Fault tolerance, or FT, is a means of providing zero downtime to select virtual machines by maintaining an exact mirror copy on a second physical server. FT is not needed for every workload; it was never intended for widespread use, and there are plenty of more appropriate alternatives for databases, mail servers, and other elements of the infrastructure designed with high-availability and redundancy in mind.
What FT is good for, however, is protecting critical workloads that do not have sufficient redundancy capabilities out of the box, such as a legacy application that fulfills a crucial role but was never architected for failover, or a next-generation workload still in early phases that lacks the robustness that comes with maturity.

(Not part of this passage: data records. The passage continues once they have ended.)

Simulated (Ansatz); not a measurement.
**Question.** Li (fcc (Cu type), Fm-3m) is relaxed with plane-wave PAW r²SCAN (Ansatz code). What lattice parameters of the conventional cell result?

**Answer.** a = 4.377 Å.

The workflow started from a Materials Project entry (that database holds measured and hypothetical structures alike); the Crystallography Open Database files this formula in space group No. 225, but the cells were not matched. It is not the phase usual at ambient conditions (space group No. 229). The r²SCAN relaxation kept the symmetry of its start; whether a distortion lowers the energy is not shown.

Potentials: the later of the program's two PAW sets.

Consider Hadoop. Doing interesting things with massive amounts of information is in the foreground these days, and Hadoop is the de facto standard when it comes to analysis of big data. Hadoop, designed to process jobs in a distributed fashion, is tolerant of compute node failures within a cluster, but a couple of the management components of Hadoop have not yet reached the same level of resiliency as the data processing nodes and remain single points of failure. A scenario like this is a perfect match for VMware vSphere Fault Tolerance, so it should be no surprise the the VMware Performance Team has recently published a study characterizing the scale of such a solution.
It’s clear that despite one of the popular objections to FT — single vCPU support — the feature fills a significant gap and critically enhances overall reliability of a distributed system, thereby contributing to the uptime of hundreds of compute nodes. And for those wishing for FT VMs with multiple CPUs, the SMP FT technology was previewed and demonstrated in a session at VMworld 2012.
Although it’s not widely known, fault tolerance is expected to be available in Windows Hyper-V someday. Don’t just take my word for it, check out this announcement to learn more about the “need” for fault tolerant Windows servers.
Evidently, the Hyper-V team has been “jealous” of this amazing zero-downtime vSphere advantage for years, so it’s no wonder that they pre-announced the capability for their own product well ahead of availability. You’ll know that they are getting close to finally providing FT capabilities when they cease to criticize VMware FT.
As with private cloud, just because Microsoft talks about something, doesn’t mean it exists.